Gained in Translation part 2 – my work

Following on from the cardboard structure I had created in the previous weeks (as a translation of the drawing I had made from my partner’s description of a plastic severed foot prop), we were tasked with further translating this into different materials – wood, and then clay moulding for a plaster cast.

My finished wooden piece

I enjoyed finding an even more generalised form for the wooden interpretation – I utilised some very strong timber (previously used as a wooden fencepost) as I wanted to evoke the solid and supportive role this object could take. Cutting and sanding this to smooth out a more organic form was hard going but I am pleased with the end result on the arch of the foot. The graining on this part also is very interesting, and unique to the material used – I think it adds a suggestion of movement and dynamism as well as materiality.

The most difficult was the concave jointing space that I cut out from the foot piece, to slot the cylinder within it. This was to replicate the joining mechanic I had used in cardboard, but it was too sharp a curve for the saw to do, so I had to cut straight towards the curve line and break off as many pieces as I could with the saw, before chiselling down by hand. This proved very hard work, and I did not quite achieve the finish I had wanted. I might find a different solution to this if I were to repeat this/look to produce a finished piece.

The cast plaster

I took quite a different approach with the clay/plaster sculpting – here rather than simplifying/generalising I explored detail that had featured in my cardboard structure, and some abstract forms. I first was interested in exploring the effect of depth and relief when carving the clay, though it was difficult to fully envisage what the finished result would be in the plaster reverse. I knew that I wanted to attempt a full standing foot like I had achieved in the other materials, so I doubled the depth of my clay to ensure I could achieve the height required. I’m not sure the generalised shape that I reproduced here is as effective with this material as the detail I captured, e.g. of the severed top of the foot in the bottom corner.

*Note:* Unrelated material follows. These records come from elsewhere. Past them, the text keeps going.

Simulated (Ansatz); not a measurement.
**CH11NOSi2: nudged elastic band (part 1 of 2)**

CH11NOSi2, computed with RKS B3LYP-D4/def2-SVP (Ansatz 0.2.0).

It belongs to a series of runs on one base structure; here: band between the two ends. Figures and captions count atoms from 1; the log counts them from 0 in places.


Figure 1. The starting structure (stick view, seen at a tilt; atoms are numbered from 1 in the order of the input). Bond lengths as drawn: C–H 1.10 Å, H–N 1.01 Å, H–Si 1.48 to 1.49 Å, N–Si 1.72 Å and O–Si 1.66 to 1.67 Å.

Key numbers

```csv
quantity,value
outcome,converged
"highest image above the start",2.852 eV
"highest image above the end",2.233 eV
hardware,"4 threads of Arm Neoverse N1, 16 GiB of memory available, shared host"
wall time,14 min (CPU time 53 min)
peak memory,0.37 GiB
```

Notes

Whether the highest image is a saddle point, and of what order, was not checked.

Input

We were given instruction to prevent undercuts in our mould, which I tried to follow, but I think some of the finer detail in my design still meant clay was not easily removed from some of the crevices.

It’s interesting I think that here again we can see I am repeating the concentric circles/vortex motif that I have been exploring in survival!

Approaches to Drawing: Research/my work

I was keen to try out the single line approach with drawing for myself having looked into Calder.

First I had a go with doing a figurative piece based on my cat, Jasmine.

My first attempt (top left) I had started with a gel pen and I like the design of this work but the line quality was not as satisfying, so I moved into brush pen for the remainder. This also gave a little more freedom to my stroke, where I perhaps had been a little more focused on ensuring the pen did not lose contact with the paper with the gel, giving a more precise and static feeling.

I explored the depiction of the distinctive markings she has – a black stripe down her back and into her tail. I think this perhaps over-complicated the picture though, and I find the more simplified line drawings more satisfying. I enjoyed adding a suggestion of texture with the outline though, and developed this in several test runs. The final work I think has the best expression of this, and I am especially pleased by the impression of the right haunch – here the line is not so literally portraying her outline but highlighting the form in another way.

It was relatively quick for me to run this exercise, so could be easily repeated, though it did require several iterations for me to explore it. Perhaps this iteration gets streamlined with practice, but I am interested that this helps process the visual into something more essential.